The principle behind this technique lies in the process of upconversion luminescence, where low-energy photons in the near-infrared (NIR) spectrum are converted into high-energy photons in the visible spectrum through the anti-Stokes mechanism. In simpler terms, the low-energy photons are absorbed by Yb3+ ions, which then transfer the energy to Ho3+ ions. The Ho3+ ions then emit a photon with a wavelength of either 550 or 650 nm, depending on the energy levels of the ions involved. The intensity ratio of these two bands is known as the luminescence intensity ratio (LIR), which is crucial in calculating the temperature.

The optical thermometry technique works by measuring the alternation of LIR with changes in temperature. As the temperature changes, the LIR also changes, thus allowing precise temperature measurement. This technique is especially useful in harsh conditions where traditional contact thermometers cannot be used. For instance, this technique can be employed for temperature measurement in intracellular environments, coalmines, and power stations.

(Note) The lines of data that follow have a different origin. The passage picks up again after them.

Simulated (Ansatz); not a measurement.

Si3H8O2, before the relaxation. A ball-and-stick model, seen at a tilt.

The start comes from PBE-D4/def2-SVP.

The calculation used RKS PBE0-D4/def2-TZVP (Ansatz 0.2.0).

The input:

Researchers at Anhui University of Technology (AHUT), China, led by Prof. Shoujun Ding, have made significant progress in this field by exploring single crystals for optical thermometry. Unlike traditional phosphors used in this technique, single crystals offer higher sensitivities due to their low symmetry and strong crystal field. The team selected a single crystal Gd0.74Y0.2TaO4 (GYTO) to hold Yb3+ and Ho3+ ions and found promising results. The maximum sensitivity achieved for this new single crystal was 0.0010 K-1 for luminescence intensity-based thermometry and 0.0037 K-1 for color-based thermometry.

This achievement has opened doors for potential applications of Yb3+ and Ho3+ co-doped GYTO single crystals in optical thermometry. The researchers are optimistic about the potential of this single crystal for use in harsh conditions and believe it can pave the way for advanced temperature measurement techniques in various fields.